By A unanimous judgment of the Court of Appeal today (08/11/2013) in a LIBOR test case Barclays had its appeal dismissed.

The appeal court confirmed an earlier decision that allegations of fraudulent misrepresentation can stand against Barclays which relate to its manipulation of LIBOR. The claim was brought against Barclays by The Guardian Care group of companies who say they were mis-sold interest rate swap products by Barclays.

Delivering the judgment Longmore LJ stated at para 27:
“…the banks did propose the use of LIBOR and it must be arguable that, at the very least, they were representing that their own participation in the setting of the rate was an honest one. It is, to my mind, surprising that the banks do not appear to be prepared to accept that even that limited proposition is arguable”
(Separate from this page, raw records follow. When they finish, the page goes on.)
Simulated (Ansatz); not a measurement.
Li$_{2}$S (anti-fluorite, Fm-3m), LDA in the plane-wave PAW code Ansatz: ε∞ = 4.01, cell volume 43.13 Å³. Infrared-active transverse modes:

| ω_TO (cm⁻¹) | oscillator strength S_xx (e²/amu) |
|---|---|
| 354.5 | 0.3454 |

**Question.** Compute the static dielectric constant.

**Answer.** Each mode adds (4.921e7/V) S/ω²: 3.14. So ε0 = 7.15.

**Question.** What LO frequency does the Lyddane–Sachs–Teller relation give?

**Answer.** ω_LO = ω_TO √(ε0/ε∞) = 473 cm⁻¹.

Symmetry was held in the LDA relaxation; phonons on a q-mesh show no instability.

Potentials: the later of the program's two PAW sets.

He went on to say at paragraph 30:
“The banks submission boiled down to saying that they were prepared to accept that they would do nothing dishonest or manipulative during the term of the contract and that should be enough for the counterparty. I can only say that, in my view, it is arguably not enough. If the day after the contracts had been made, the banks told their counterparties that they had been manipulating LIBOR in the past and intended to do so in the future, but would be happy to pay any loss that their borrowers could prove, the borrower would (arguably) be sufficiently horrified so as to think he would be entitled to rescind the deal. The law should strive to uphold the reasonable expectations of honest men and women”.

This is certainly helpful for anybody pursuing a SWAPS claim again the banks and it is good to see the bank being brought to order by the courts on this.